During the month of February, as Americans remember the accomplishments and achievements of African Americans, the Minden Press-Herald will contribute to sponsoring the ideas held by local students as they observe African American History Month.
"In honor of African American History Month, the Minden Press-Herald is seeking short essays or poems from students in fourth through eighth grades and ninth through 12th grades," said Press-Herald Publisher Josh Beavers "We are looking forward to publishing the hard work of students in the area as we promote honoring the accomplishments of African Americans."
According to http: www.africanamericanhistorymonth.gov/, Harvard-trained historian, Carter G. Woodson, hoped to raise awareness of African American's contributions to civilization. Woodson founded the Association for the Study of Negro Life and History (ASNLH) and announced Negro History Week in 1925.
The event was first celebrated during a week in February 1926 that encompassed the birthdays of both Abraham Lincoln and Frederick Douglass.
By the time of Woodson's death in 1950, Negro History Week had become a central part of African American life and substantial progress had been made in bringing more Americans to appreciate the celebration. At mid–century, mayors of cities nationwide issued proclamations noting Negro History Week.

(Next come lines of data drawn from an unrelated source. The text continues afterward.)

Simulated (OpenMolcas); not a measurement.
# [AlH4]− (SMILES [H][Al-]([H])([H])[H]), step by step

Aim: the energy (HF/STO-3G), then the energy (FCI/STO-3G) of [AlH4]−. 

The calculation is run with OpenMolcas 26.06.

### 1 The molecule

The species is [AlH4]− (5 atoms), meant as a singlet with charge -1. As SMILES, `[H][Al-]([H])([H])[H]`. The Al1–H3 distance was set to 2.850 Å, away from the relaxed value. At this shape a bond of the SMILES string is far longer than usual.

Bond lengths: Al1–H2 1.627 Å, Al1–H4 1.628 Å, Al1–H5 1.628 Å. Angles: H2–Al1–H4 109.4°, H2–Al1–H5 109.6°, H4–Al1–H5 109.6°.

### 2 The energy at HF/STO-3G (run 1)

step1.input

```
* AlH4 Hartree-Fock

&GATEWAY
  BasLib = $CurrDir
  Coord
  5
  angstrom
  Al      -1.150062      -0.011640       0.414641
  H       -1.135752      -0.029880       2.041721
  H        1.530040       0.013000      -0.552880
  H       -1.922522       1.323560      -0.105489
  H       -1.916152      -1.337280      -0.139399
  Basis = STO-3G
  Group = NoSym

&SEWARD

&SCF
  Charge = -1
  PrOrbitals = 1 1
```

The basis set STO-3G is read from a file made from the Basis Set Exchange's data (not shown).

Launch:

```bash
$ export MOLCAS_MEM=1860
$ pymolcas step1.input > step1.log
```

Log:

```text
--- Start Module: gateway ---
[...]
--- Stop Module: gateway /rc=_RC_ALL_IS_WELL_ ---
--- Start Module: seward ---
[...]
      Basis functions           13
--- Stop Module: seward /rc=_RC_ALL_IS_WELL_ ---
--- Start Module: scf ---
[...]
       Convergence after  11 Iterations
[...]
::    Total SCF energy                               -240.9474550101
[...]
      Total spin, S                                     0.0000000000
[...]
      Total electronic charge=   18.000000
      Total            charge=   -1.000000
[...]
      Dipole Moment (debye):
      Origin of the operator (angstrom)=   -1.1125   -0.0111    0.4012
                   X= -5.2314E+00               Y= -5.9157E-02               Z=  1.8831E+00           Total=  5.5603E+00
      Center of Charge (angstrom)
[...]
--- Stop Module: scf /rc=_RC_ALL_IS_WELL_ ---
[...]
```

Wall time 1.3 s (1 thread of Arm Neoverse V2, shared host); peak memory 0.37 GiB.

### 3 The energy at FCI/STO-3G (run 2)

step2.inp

The celebration was expanded to a month in 1976, the same year as the nation's bicentennial. President Gerald R. Ford urged Americans to "seize the opportunity to honor the too-often neglected accomplishments of black Americans in every area of endeavor throughout our history."
That year, 50 years after the first celebration, the association held the first African American History Month. Since then each American president has issued African American History Month proclamations.
The association – now the Association for the Study of African American Life and History (ASALH) – continues to promote the study of Black history all year.
"Essays or poems should explain why this month of observance is important," Beavers said. "Students will have to write effectively to express their thoughts, but I'm confident there will be many students who can rise to the challenge."
Essays and poems are limited to 150 words and must be submitted by February 11.